Tuesday 23 January 2007

Down With Web Standards, Up With Disruption

In response to Vallywags widget rant by Nick Denton who stated unceremoniously that AVC’s use of widgets are "a violation of blog principles", Fred Wilson replied:

“I'd like to see where those principals are written down, because I missed them and want to know what other principals I am violating.”

Enter the socialmediaclub whose mission in part is:

“for the purpose of sharing best practices, establishing ethics and standards”

Got me thinking about why I believe we don’t need non-technical standards on the Web (you can alternatively think of this list as the reasons I have always hated usability guru Jacob Neilson)
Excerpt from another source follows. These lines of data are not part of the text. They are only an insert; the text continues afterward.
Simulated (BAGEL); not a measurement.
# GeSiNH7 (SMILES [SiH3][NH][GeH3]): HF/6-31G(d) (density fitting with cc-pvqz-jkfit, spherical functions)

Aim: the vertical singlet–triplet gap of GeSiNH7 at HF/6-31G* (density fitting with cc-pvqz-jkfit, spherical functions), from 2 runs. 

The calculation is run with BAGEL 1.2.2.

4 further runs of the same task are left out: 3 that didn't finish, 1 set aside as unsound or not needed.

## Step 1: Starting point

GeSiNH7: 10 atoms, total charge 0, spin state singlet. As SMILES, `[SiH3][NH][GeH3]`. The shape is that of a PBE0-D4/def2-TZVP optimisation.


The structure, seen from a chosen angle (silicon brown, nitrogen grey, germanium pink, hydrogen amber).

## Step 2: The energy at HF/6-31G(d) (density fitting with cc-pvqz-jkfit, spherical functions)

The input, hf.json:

1. it’s too early to say there is ONE way to do anything or there’s a RIGHT way to do anything
2. it crushes creativity
3. it crushes innovation
4. it creates hierarchy
5. it doesn’t take into consideration developing technologies
6. it manufactures experts
7. it creates false Gods

4 comments:

Anonymous said...

Just curious how you connect the dots with Nick's independent assumptions and our work with Social Media Club, which is based on having conversation about such matters and figuring out what works best.

To be more blunt, are you saying that supporting the Creative Commons is not a good idea? What about Microformats?

Leigh said...

Hi Chris,

Tnx for stopping by.

I was not referring to your entire organization but rather to the notion of creating "standards" in general in the Web space and understood this as part of what your orgnization is trying to do.

If you are saying that the "standards" that your mission refers to is about creative commons and microformats then I stand corrected (it was why i attemped to make a distinction when it comes to technical standards for example although agruably it's not the right term).

As for "having convesations and figuring out what works best", I welcome coversations but am not sure who gets to determine the 'what works best part' or really what that even means.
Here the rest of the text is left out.